Turns out the issue was around casting the types of those arrays. This works when making sure the arrays types are ::text::text[]:

SELECT 
    -- ps.schemaname,
    -- ps.tablename,
    ps.attname as "column_name",
    mt.mcv AS "most_common_vals",
    mt.mcf AS "most_common_freqs",
    ps.avg_width,
    ps.n_distinct,
    ps.correlation,
    ps.null_frac -- fraction of column entries that are null
FROM pg_stats AS ps
-- for scalar type columns:
CROSS JOIN LATERAL unnest(
    ps.most_common_vals::text::text[], 
    ps.most_common_freqs::text::text[]
) AS mt(mcv, mcf)
WHERE
        ps.tablename = 'my_table_name'
    AND ps.attname IN ('my_important_column_1', 'my_important_column_2')
    AND mt.mcv IS NOT NULL
    AND mt.mcf IS NOT NULL
ORDER BY ps.attname, mt.mcf DESC;

The output is the expected pivot of the original view pg_stats with one row for each element of those arrays.

One gotcha on ps_stats: the pairs of most_common_vals and most_common_freqs can be treated as a map. So in this case it makes sense to pivot the table with both pivoted columns.
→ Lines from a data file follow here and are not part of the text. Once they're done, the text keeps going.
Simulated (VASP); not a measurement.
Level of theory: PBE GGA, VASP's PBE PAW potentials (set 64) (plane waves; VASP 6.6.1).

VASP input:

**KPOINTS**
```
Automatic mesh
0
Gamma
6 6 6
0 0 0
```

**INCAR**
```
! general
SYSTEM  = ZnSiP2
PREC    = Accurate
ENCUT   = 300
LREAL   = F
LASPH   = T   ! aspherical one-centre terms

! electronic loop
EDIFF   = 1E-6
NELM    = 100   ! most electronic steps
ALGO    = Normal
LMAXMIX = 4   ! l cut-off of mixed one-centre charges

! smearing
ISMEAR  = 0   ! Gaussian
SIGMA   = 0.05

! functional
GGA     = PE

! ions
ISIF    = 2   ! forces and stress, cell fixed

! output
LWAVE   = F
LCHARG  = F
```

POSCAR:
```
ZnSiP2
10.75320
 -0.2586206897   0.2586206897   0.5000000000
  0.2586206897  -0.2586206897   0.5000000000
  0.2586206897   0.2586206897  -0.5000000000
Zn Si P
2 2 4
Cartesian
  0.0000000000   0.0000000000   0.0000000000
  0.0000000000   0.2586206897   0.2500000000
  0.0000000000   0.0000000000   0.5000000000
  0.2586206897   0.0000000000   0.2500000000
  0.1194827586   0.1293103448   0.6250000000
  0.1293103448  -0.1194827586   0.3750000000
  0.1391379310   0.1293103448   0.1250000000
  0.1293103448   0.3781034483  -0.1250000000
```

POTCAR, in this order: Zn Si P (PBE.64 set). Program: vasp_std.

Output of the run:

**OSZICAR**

On the other hand the histogram column histogram_bounds is independent from the above. It just shows the 10 bands to go from 0% to 100% in steps of 10%. It doesn't make sense to mix this column with the 2 columns above. This histogram column very much depend on the data we are dealing with, sometimes it doesn't even make sense to take this information into consideration at all.